IBM, Microsoft and Big Tech Antitrust Folly

From The Wall Street Journal:

The continuing trial of Google, along with lawsuits against Amazon and Meta, have brought antitrust back into the public eye. These suits recall the 1969 case against IBM and the 1998 case against Microsoft, the great antitrust battles of the latter half of the 20th century.

Supporters of aggressive antitrust enforcement think that only antitrust suits prevented IBM from commandeering the personal-computer market and Microsoft from taking over the internet. But that’s an urban legend.

Historical evidence rebuts the claim that the antitrust suit forced IBM to stop bundling application software with its machines, jump-starting the modern software industry. As early as 1966, IBM had already made the decision to unbundle independent of the suit because it could no longer provide the variety of software that users demanded.

In the 1960s, IBM led the mainframe computer industry by offering a product that consumers valued for its technical quality and complementary products, coupled with IBM’s customer service. Does that mean IBM would have swallowed the personal-computer industry if the government hadn’t stopped it?

No. IBM was aggressively developing its PC while the trial dragged on. To create it, IBM had given a unit in Boca Raton, Fla., the autonomy of a startup. The company introduced its first PC in August 1981. The machines were selling briskly by the time the Justice Department dropped its antitrust suit in January 1982.

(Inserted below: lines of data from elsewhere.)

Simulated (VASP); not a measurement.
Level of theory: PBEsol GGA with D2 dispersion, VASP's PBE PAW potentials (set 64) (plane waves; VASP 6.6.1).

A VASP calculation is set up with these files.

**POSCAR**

Yet the company’s mainframe computer business proved a liability in the new market. Existing divisions fought for control of the PC, and executives quickly eliminated the autonomy of the PC unit, assigning the new product to legacy divisions. A legion of agile “clone” makers quickly wrested the market away from IBM forever.

IBM had considered the PC a minor complement to mainframe computers, but the PC ended up killing off the traditional mainframe. The once-dominant company lost $8 billion in the second quarter of 1993.

Microsoft’s story is similar. The company also created a unit with considerable autonomy to create its browser, Internet Explorer. The company pressured its operating-system customers to adopt Explorer and engaged in other contracting practices that would be subjected to sanctions in the final antitrust judgment. By 2001, Internet Explorer had vanquished Netscape Navigator in the “browser war.”

Yet far from exploiting the internet, Microsoft managed its browser as a complement to its operating system, the company’s cash cow. Careful historical scholarship suggests that the company did so not because of the antitrust suit but because of many of the same internal forces that hindered IBM’s PC.

Microsoft disbanded its autonomous browser unit and assigned the new technology to its legacy divisions. The effort to dethrone Navigator had always been motivated by the fear that a browser could replace Microsoft’s operating system, and an independent Internet Explorer unit would threaten the operating-system business in the same way Netscape had.

Microsoft had a brighter future than IBM and continued to dominate the browser market for a few years, but Google, a company not burdened with existing assets and capabilities, would exploit the internet more fully.

If there was an antitrust case from the late 20th century that might have had dramatic consequences for technology, it was the long-running suit against AT&T, which resulted in the breakup of the telephone giant in 1982. Unlike today’s targets, however, AT&T was a regulated monopoly. Its breakup was an act of deregulation in the name of antitrust.

Link to the rest at The Wall Street Journal (Sorry if you encounter a paywall)

As the OP mentioned, in 1969, the government launched an antitrust suit against IBM. Despite a huge court tussle, the suit was finally dismissed by the Reagan administration in 1982.

We don’t know what would have happened had the ’69 antitrust suit had not been filed and consumed a huge amount of time of many smart people at IBM, but by 1982, Microsoft was on a roll with PC-DOS and the momentum toward the personal computer was well underway.

Clones of PC-DOS lead by MS-DOS from Microsoft and clones of IBM’s PC personal computers proliferated like rabbits. Compaq, founded in 1982, became the first major producer of PC clones by 1984 and sold larger businesses very effectively.

Radio Shack’s Tandy PC clones proliferated through about 8,000 store locations in urban and small-town locations across the US, UK, Canada and Australia in the 1990’s, aggressively driving the cost of personal computers down so more families and small businesses could afford them.